The Sankalp programme honours its commitment of providing access to quality, holistic education for marginalized children in India by addressing learning achievement gapsthrough active participation of the community.
SANKALP: A NEED OF THE HOUR
“Human Capital with democratic values and scientific outlook for transformation”
COMPONENTS OF SANKALP PROGRAMME
Sankalp model and programmes facilitate quality learning through innovative teaching – learning methods and pedagogy, while also providing opportunities for holistic development of children and youth through life skills education, extra-curricular activities and overall personality development.
Self – dignity, Self – esteem, Self confidence, Positive outlook, Interpersonal relationship
Subject knowledge, Comprehension, Analytical skills, Articulation
Educating about rights, Inculcating values, Social consciousness
OUR FOCUS GROUPS
Supplementary Education Centers (SECs)
Target Group: 1st –5th std. children
Non-school going and/children enrolled in Government schools are engaged in holistic learning activities for 2-3 hours outside regular school hours.
Short-term Residential Training
Target Group: 3rd -9th std. children
For 15 days, 2-3 times a year, children are provided rigorous academic and life skills inputs to enable their holistic development.
Children’s Resource Centres (CRCs)
Target Group: 6th -8th std. children
Children from 3-4 villages are brought together at a cluster level centre, outside school hours, to engage them in academic and non- academic learning for 2-3 hours a day.
Long-term Residential Training
Target Group: Up to 2 yrs; for children in 9th – 10th or 11th – 12th std.
To support them through demands of higher education, promising children are provided rigorous academic and non-academic support to help transition aforementioned milestones.
Youth Resource Centres
Target Group: Adolescents
Students of senior secondary or tertiary education at the Panchayat/Block level are guided towards academic excellence, leadership skills and personality development by engaging them in a multitude of carefully designed activities/initiatives.
Kishori Groups (for females)
Target Group: Adolescents
As a means of empowering them, girls are given information about their rights (including their sexual and reproductive health) and trained on essential life skills through monthly meetings under guidance of mentors.
Target Group: Mothers of children enrolled in learning centres
Mata Samiti members act as agents for community and resource mobilization and ensure regularity of quality inputs for all children within and outside Government schools. Additionally, they are trained to ensure social equity and access to entitlements by becoming active within local governance.
SOME INNOVATIVE INTERVENTIONS
As a means to support and add impetus to Sankalp interventions in their respective operational areas, some partner organizations are implementing additional programmes namely:
Pre-Primary/ Preschool Education
Children aged 3-5 years are engaged in age-appropriate activities for 3 hours daily, which additionally act as a means of achieving school readiness and a motivation to learn, which may prevent future school drop-outs and child labour.

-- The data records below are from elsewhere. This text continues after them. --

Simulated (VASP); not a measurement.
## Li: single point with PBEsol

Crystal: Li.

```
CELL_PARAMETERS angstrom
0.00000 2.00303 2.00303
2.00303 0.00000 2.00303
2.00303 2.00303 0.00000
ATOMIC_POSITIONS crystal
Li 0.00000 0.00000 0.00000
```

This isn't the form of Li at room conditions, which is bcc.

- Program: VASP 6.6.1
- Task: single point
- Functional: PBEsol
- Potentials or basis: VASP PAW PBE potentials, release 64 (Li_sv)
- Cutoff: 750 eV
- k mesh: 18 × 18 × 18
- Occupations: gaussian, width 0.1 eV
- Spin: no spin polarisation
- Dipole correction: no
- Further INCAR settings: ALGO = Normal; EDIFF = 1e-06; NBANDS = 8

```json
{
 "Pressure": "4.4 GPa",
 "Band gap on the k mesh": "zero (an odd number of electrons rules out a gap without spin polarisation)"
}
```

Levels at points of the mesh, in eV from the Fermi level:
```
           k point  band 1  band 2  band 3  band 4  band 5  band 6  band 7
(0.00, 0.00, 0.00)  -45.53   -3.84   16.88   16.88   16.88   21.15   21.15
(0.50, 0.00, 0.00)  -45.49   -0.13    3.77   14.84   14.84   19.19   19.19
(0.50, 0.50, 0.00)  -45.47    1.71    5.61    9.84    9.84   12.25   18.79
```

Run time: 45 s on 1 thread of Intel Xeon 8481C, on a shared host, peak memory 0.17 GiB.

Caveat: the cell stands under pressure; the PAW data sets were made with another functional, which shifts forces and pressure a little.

School drop-out girls receive nine months’ residential training focusing on academic learning in morning hours and vocational skill trainings (tailoring, cooking, soap making, beautician etc.) in the afternoons. This program also focuses on life skill education.
Ambedkar Prerna Dal (APD)/ Ambedkar Prerna Yuva Dal (APYD)
This village level group is designed to promote quality learning, group study, collective actions, awareness of rights and inculcating leadership qualities among children by means of multiple activities in bi-monthly meetings.
SANKALP COLLABORATION WITH GOVERNMENT
Linkages with Village Education Committees (VECs), Panchayati Raj Institutions (PRIs) as well as School Management Committees (SMCs) within Government schools are maintained on a regular basis through interface and advocacy meetings, workshops and consultations, training and capacity building of teachers, curricular innovations, and joint visits to programme sites. Other than quality education, there is liaison with departments responsible for protection and development of children.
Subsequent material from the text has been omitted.